MTA chief knew about Hudson Yards station’s problems earlier

Thomas Prendergast, chairman and chief executive of the MTA, right, speaks during a panel discussion with John Degnan, chairman of the Port Authority of New York and New Jersey, on Tuesday, March 22, 2016. Prendergast says he may have known the Hudson Yards subway station had issues prior to his current position. Credit: Bloomberg / Chris Goodney
The head of the MTA said Wednesday he could not remember exactly when he learned the new subway station at Hudson Yards on the West Side of Manhattan had a leaking roof and other problems.
“I’m trying to remember,” MTA President and Chief Executive Thomas Prendergast said after the agency’s monthly meeting in Lower Manhattan.
He said some problems might have come to his attention earlier, when he was president of the Transit Authority from 2009 through the end of 2012.
Other problems might have come to his attention since he took over the MTA on Jan. 1, 2013, he said.
The station at 34th Street and 11th Avenue opened in September. It is a gleaming terminal for the $2.4 billion, 1.5 mile extension of the No. 7 line, which had ended at Times Square.

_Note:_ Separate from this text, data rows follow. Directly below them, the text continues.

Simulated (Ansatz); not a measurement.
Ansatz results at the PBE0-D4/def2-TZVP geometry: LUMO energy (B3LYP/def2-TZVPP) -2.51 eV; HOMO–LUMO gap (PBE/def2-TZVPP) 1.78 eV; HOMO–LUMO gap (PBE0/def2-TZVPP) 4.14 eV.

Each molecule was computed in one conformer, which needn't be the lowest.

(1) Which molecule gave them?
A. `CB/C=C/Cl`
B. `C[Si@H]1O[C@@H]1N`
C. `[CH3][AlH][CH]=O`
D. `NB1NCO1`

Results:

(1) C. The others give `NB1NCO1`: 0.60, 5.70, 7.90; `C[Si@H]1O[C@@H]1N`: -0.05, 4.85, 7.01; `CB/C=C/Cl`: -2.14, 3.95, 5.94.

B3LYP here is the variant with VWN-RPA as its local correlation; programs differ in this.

A published report a week ago revealed that the roof leaks badly, and several members of the MTA’s Transit and Bus Committee said at their monthly meeting Monday that they had not been informed of the problems.
“So what I knew and remembered as both the president of transit and now as the chairman and CEO could be distinctly different from what other board members remember,” Prendergast said Wednesday. “And it’s important for me as the CEO and as the chairman to give them the information they need to keep track of it.”
He said a review of the problems at the station by the agency’s independent engineer, which he ordered Monday, should be done within 30 to 60 days.
Published reports about shuttered bathroom and inoperative escalators at the Hudson Yards station were not connected to the leaks, Michael Horodniceanu, president of MTA Capital Construction, said Monday.
He said the bathrooms were closed because of “blockages” that often occur in public facilities, and the escalator that was broken was under warranty and had been fixed.
He said the firm that built the station, Yonkers Contracting, would pay all cost of the roof repair.